A spokeswoman tells me there are no details to share yet; it’s just something being tested. But if the Times actually does this, what would the product look like? As a (late) twenty-something, I felt qualified to speculate.

What should it cost?

Not only am I completely capable of reading the adult version of the Times all by myself, I get the print version delivered on the weekends. This is actually kind of a steal because in New York City, where I live, weekend home delivery includes all-digital access and is only $7.20 a week, compared to digital-only access at $8.75 a week. Plus on weekends when I’m not home, I can just cancel delivery for those days, get my account credited and still have digital access all month: That’s why I paid just $11.80 for December, a month when I was traveling a lot, and I probably visited every day that month.

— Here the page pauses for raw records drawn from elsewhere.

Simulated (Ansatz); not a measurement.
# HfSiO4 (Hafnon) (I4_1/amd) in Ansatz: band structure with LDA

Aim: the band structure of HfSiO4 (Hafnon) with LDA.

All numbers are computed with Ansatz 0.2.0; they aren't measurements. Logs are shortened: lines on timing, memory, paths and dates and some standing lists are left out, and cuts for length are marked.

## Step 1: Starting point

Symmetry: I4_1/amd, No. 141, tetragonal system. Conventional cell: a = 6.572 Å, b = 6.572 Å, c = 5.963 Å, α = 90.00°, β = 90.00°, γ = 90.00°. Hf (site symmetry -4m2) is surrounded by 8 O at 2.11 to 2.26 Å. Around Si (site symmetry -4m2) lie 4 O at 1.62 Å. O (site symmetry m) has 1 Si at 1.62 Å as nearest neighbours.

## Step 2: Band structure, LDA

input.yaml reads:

Assuming the NYT doesn’t ban this practice at some point, and I hope they don’t (I don’t do it that often — I swear!), $11.80 is a really good deal for a full month of digital access. Could “NYT Junior” (which I’ll call the concept throughout this piece because it’s apparently how they’re referring to it in-house) conceivably cost less than that? Let’s say they charge $10 to $15 a month for online/tablet/smartphone access, about half of what it costs for everybody now: If the content is limited, that’s a worse deal than what I’m getting now.

Which content would be removed?

“We’ll definitely leave in the Styles section. But let’s take out International, Dining and the Book Review…” This line of thinking, while easy to imagine, would be a mistake. I assume college students and recent grads care most about the sections of the paper that older people also care most about: The investigative reporting, the book review section that’s been cut from so many other newspapers, Paul Krugman — the stuff that can’t be duplicated, the serious coverage that makes the TimesĀ Times-y. Stories like these, meanwhile, seem less fresh despite the fact that they focus on the very millennials the NYT is trying to reach. And much of the coverage that some NYT exec might think is most aimed at a younger audience could be, in fact, the same stuff that is most easily found for free all over the internet.

Can you customize it?

But maybe some twenty-somethings really love the Styles section and couldn’t care less about the book review. So why not offer a customizable package that allows an “entry-level” reader to select the content — by section — that he or she wants to pay for?

Maybe each section of the paper could be assigned some dollar value: The stuff that normally appears in the A section of the print paper (or in the International/U.S./Politics sections online), for instance, could be $5 a month; all the Arts coverage could be another $5, or could be broken out by type (books, music and so on) and charged for that way; the Styles, Dining and Home sections could cost $2 each per month; the magazine could be $3… This might be tough to put in place technologically, but the idea is that the user would then have access to all of the sections he or she chooses online and through apps. The other sections might fall under a metered paywall or simply not be available to those who aren’t paying for them.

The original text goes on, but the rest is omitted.